The vehicle of the present invention can be equipped with any of the power source apparatus described above. The above and further objects of the present invention as well as the features thereof will become more apparent from the following detailed description to be made in conjunction with the accompanying drawings.

BRIEF DESCRIPTION OF THE DRAWINGS

FIG. 1 is an oblique view of a power source apparatus to supply electric power for the first embodiment of the present invention;

FIG. 2 is an exploded oblique view of the power source apparatus shown in FIG. 1;

FIG. 3 is an exploded oblique view from below and behind the power source apparatus shown in FIG. 1;

FIG. 4 is a horizontal cross-section view of the power source apparatus shown in FIG. 1;

FIG. 5 is a vertical cross-section in the lengthwise direction of the power source apparatus shown in FIG. 1;

FIG. 6 is a vertical cross-section laterally across the power source apparatus shown in FIG. 1 with an enlarged inset showing a region of interest;

FIG. 7 is an enlarged cross-section view of an important region of the power source apparatus shown in FIG. 4;

FIG. 8 is an enlarged cross-section view of an important region of the power source apparatus shown in FIG. 5;

FIG. 9 is an enlarged oblique view of a battery module;

FIG. 10 is an exploded cross-section view showing a fit-together structure for stacking a plurality of battery modules;

FIG. 11 is an exploded cross-section view showing another example of a fit-together structure for stacking a plurality of battery modules;

FIG. 12 is an exploded cross-section view showing another example of a fit-together structure for stacking a plurality of battery modules;

FIG. 13 is an exploded oblique view showing another example of a fit-together structure for stacking a plurality of battery modules;

FIG. 14 is a block diagram showing a hybrid vehicle, which is driven by a motor and an engine, as an example of a vehicle equipped with a power source apparatus for an embodiment of the present invention;

FIG. 15 is a block diagram showing an electric vehicle, which is driven by a motor only, as an example of a vehicle equipped with a power source apparatus for an embodiment of the present invention; and

FIG. 16 is a block diagram showing an embodiment of the power source apparatus of the present invention used as a power storage apparatus.

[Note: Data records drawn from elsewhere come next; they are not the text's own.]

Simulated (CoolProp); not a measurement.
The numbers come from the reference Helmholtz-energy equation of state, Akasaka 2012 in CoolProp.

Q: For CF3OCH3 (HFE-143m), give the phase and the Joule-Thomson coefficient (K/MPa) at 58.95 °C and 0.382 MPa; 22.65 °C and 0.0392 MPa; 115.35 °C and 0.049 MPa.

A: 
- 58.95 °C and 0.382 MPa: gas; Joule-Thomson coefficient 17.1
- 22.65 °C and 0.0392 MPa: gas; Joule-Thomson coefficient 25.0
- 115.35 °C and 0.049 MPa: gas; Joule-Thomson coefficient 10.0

DETAILED DESCRIPTION OF THE EMBODIMENTS

The following describes embodiments of the present invention based on the figures. However, the following embodiments are merely specific examples of a power source apparatus to supply electric power and vehicle equipped with the power source apparatus representative of the technology associated with the present invention, and the power source apparatus and vehicle of the present invention are not limited to the embodiments described below. Further, to promote understanding of the scope of the claims, components shown in the embodiments of this patent application are named and labeled. However, components cited in the claims are in no way limited to the components described in the embodiments.

Primarily, the power source apparatus to supply electric power of the present invention is carried in an electric powered vehicle such as a hybrid vehicle or electric vehicle, and is used as the driving power source that supplies power to the driving motor of the vehicle. Or, the power source apparatus is used to store solar cell power and output power at night or during daytime peak-power usage times.

The power source apparatus shown in FIGS. 1-8 is provided with a battery block 3 having a plurality of rectangular batteries 1 disposed in a stacked configuration with conducting external cases 11 insulated by insulating layers 2, a cooling plate 4 that cools the rectangular batteries 1 that make up the battery block 3 from the bottom surfaces 1A of the external cases 11, and a cooling mechanism 5 that cools the cooling plate 4. The cooling mechanism 5 of this power source apparatus circulates a coolant through the cooling plate 4 to cool the cooling plate 4. External cases 11 are joined to, and thermally coupled with the cooling plate 4 to forcibly cool the rectangular batteries 1. The cooling mechanism 5 detects rectangular battery 1 temperature to control cooling plate 4 temperature. When rectangular battery 1 temperature exceeds a set temperature, the cooling mechanism 5 circulates coolant through the cooling plate 4 to cool the rectangular batteries 1 via the cooling plate 4. When rectangular battery 1 temperature drops below the set temperature, the cooling mechanism 5 stops circulating coolant through the cooling plate 4.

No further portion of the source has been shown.